Annoy a dinosaur and it can turn on you. That's what San Francisco-based Rainforest Action Network learned after a year of targeting Boise Cascade for "predatory logging practices" in endangered and old-growth forests around the world. Through its Web site (www.ran.org), leaflets, and creative protests (sometimes involving civil disobedience), RAN has worked to educate the public about the timber giant's anti-environmental role.

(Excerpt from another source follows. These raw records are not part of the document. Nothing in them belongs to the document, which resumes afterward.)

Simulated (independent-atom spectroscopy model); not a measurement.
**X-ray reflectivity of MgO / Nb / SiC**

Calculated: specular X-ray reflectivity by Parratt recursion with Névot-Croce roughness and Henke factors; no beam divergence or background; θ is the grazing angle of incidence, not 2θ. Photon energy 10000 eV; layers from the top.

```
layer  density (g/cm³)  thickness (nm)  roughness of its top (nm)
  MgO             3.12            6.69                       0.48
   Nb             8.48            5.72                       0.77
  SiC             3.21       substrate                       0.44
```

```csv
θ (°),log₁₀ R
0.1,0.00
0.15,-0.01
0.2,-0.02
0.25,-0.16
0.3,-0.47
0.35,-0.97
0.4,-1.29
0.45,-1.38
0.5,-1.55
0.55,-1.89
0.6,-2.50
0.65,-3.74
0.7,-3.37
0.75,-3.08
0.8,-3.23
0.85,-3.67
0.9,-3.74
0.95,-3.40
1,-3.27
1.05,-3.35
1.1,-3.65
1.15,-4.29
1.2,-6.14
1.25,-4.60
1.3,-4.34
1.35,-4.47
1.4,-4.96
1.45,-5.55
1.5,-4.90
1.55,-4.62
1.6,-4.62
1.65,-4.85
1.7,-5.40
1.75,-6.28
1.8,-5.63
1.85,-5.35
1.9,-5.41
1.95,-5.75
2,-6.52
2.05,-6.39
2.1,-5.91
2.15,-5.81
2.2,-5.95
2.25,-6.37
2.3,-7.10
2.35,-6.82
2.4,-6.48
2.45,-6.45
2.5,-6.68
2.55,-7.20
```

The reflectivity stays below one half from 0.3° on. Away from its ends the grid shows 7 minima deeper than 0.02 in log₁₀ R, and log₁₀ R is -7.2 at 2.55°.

Boise Cascade was not amused by RAN's efforts. The company wrote to the nonprofit group's funders, complaining about its "harassment and intimidation"--such as the thousands of letters RAN got schoolchildren to write to Boise CEO George Harad asking him to end old-growth logging. The company's allies have also piled on: In June, the right-wing think tank Frontiers of Freedom (founded by former Republican senator Malcolm Wallop of Wyoming and largely funded by R. J. Reynolds and Mobil) began a crusade to get the Internal Revenue Service to revoke RAN's tax-exempt status. RAN should be ineligible, the group contended, because of its "pressure campaigns aimed at forcing companies to change the way they do business." By way of example, they cite an October 2000 incident when "RAN activists taunted Boise Cascade by floating over the company's headquarters a 120-foot inflatable balloon shaped like a dinosaur and bearing a sign reading: 'Boise Cascade: I love logging old growth.'"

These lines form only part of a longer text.